One of my favorite, yet cheesy bits that David Letterman does on his show is “Will It Float?” Basically something is chosen, like, say, a cheese log. Dave and Paul Schafer vote on whether it will float or not, then they drop the object into a tank of water. That’s pretty much it. (BTW, a cheese log sinks)
When you are talking about making an idea float, you need to not only steward the resources you have been entrusted with, but you need to steward the idea that has been presented.
In the past, if we didn’t have the resources to do someone’s exact idea, I would usually just tell them it couldn’t be done, and expect them to come up with a new idea. This was before I realized how difficult it is to have an idea in the first place.
When I approached brainstorming this way, I’m not a team player, I’m not providing solutions, but only pointing out problems. The amount of time and effort that it takes to come up with a new idea is not something to take lightly, and if something can’t work with what we have, how can I help shape the idea to fit what we can do?
If it hasn’t been clear to you already, nobody really knows the world of production like you do. What better person to help figure out how to make an idea work than you?

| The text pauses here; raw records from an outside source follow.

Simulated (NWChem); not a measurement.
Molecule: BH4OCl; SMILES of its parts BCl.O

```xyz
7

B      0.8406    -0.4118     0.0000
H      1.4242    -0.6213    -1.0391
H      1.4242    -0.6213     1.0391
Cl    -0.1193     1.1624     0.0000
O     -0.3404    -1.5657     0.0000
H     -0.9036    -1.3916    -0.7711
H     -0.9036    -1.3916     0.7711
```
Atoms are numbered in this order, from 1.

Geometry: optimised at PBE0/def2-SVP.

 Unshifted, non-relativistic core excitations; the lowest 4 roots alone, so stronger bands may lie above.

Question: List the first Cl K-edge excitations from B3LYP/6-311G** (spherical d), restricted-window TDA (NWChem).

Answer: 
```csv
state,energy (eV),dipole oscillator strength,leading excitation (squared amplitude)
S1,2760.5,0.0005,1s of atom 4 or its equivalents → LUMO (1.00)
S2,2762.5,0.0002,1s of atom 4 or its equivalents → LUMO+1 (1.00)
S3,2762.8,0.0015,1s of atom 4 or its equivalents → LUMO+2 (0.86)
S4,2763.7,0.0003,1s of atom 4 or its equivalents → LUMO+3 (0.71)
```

When you first hear an idea, and how production plays into it, you are only skimming the surface. It is based on what someone else imagines can be done with production. When you start imagining how to accomplish the idea, you are drilling down to the idea’s essence. In my opinion, any time you can simplify the idea into its primary components, you stripping away the unnecessary parts and getting to the heart.
Once you are there, you are able to see more clearly what production can add or subtract, to bring out this essential part of the idea. Just writing this down I get excited! This is where the fusion of the technical and creative arts really come together! This is what God had in mind when he created you and put you on the team you’re on!